The Police have confirmed that they have arrested 35 of the students who will help them with investigations into the vandalism of school property. Station commander Superitendent Onkemetse Tawana said the police attacked from a distance because the students were very hostile so they needed space to retreat if need be.

'We will be interviewing them (arrested students) and eliminate those who are not implicated. We will then see if crime has been committed then we will open a case against those implicated,' she said.

The chaos started at break time when the students instead of queuing orderly, allegedly made a scramble for the bread which they threw all over the dining hall floor. According to one Form Four student, it seemed like a planned incident after a placard was found in the toilets calling all students for a meeting at the softball grounds that would look at the impact of the national public service strike on their learning. It was reported that after the commotion in the dining hall the students met at the grounds and sang struggle songs catching the school leadership off guard who asked the day scholars to go home and boarders to return to their hostels. It would later emerge that the police had already been called in case the situation got out of hand.

One student said that when they went out of the school they were met by the police officers in riot gear ready for combat. 'What were we supposed to do after being told to go home then at the gate being pushed inside the school by the police officers. We ran all over the schools and that is when all the damage was done to school property.

This was started by the Form Fives who are troubled by what will happen to their course work now if the teachers do not teach from where they left off when they decided to strike,' stated one Form Four student. 'The painful thing is that those who commute from Thamaga and surrounding villages were arrested at the bus stops and at the gate while waiting for the combis that transport them,' the student said.

However, the school head Kealogile Kobe said that he was in Kanye attending a meeting at the Education Regional Offices when he was called with the news. He said though he found that the students had dispersed, he assumed from the placards that were salvaged from the commotion that the students are troubled by the teachers who have refused to cover topics that were supposed to have been taught during the eight weeks that they were on strike.

The placards read: 'No Projects, no Course work, What are we to get? X? Gare dumalane', 'When the elephants fight it is the grass that suffers. We want our right to education. Why should we suffer for what we were not part of?'

Kobe said he is yet to give a report to the regional director but the boarders would remain in school.

Arriving at the police station. students who were arrested looked tired and helpless as they sat in the shades. 'We don't know why we were arrested because we did nothing wrong,' said one boy. Three girls told Mmegi how they were chased by the police car right to their homes.
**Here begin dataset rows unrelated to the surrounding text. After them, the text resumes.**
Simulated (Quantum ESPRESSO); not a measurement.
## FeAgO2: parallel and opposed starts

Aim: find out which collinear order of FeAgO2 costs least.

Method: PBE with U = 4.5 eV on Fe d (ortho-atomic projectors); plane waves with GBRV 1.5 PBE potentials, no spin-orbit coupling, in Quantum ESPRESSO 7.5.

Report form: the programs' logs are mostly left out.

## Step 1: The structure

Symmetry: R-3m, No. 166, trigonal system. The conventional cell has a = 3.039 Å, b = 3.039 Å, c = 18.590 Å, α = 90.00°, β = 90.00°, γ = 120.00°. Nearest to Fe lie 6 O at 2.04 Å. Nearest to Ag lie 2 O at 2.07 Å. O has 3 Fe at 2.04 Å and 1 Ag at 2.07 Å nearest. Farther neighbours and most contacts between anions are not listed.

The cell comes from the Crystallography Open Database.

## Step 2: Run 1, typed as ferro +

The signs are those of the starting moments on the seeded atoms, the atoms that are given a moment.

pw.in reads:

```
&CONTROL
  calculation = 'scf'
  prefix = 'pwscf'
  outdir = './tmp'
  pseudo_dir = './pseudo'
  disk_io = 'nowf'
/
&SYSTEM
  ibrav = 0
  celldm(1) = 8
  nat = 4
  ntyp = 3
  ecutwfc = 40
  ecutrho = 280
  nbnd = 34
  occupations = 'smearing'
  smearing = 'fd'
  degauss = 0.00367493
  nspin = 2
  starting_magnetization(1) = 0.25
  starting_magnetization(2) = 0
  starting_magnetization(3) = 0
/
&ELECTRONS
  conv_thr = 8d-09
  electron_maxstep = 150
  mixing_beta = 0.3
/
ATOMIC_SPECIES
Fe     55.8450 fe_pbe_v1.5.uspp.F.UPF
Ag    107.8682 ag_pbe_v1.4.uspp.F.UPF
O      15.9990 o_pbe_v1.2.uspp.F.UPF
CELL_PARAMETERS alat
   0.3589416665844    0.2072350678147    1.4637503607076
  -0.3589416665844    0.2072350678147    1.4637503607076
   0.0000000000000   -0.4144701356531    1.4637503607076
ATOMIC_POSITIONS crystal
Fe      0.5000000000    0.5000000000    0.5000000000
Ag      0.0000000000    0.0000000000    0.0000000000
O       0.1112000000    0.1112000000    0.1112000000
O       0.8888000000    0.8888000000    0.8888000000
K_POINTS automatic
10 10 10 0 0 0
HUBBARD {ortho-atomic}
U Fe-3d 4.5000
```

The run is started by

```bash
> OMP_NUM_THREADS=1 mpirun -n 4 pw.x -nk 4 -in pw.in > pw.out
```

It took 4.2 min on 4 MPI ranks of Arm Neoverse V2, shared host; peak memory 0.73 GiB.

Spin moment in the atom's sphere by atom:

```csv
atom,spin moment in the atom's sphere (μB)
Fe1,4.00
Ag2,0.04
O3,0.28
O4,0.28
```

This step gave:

'Can you believe it if we told you right now that the police with their guns came in their car, stopped by the gate, not even greeting our parents but came straight into the house and pulled us out making derogatory terms at us.

They searched the house and when my mother asked them what we had done one of them told her we will tell her ourselves later,' said the student, showing Mmegi her torn skirt from the jostling.

Teachers who were on strike have said through their unions that they will not be doing any backlog work because they have not been paid for the time that they were on strike.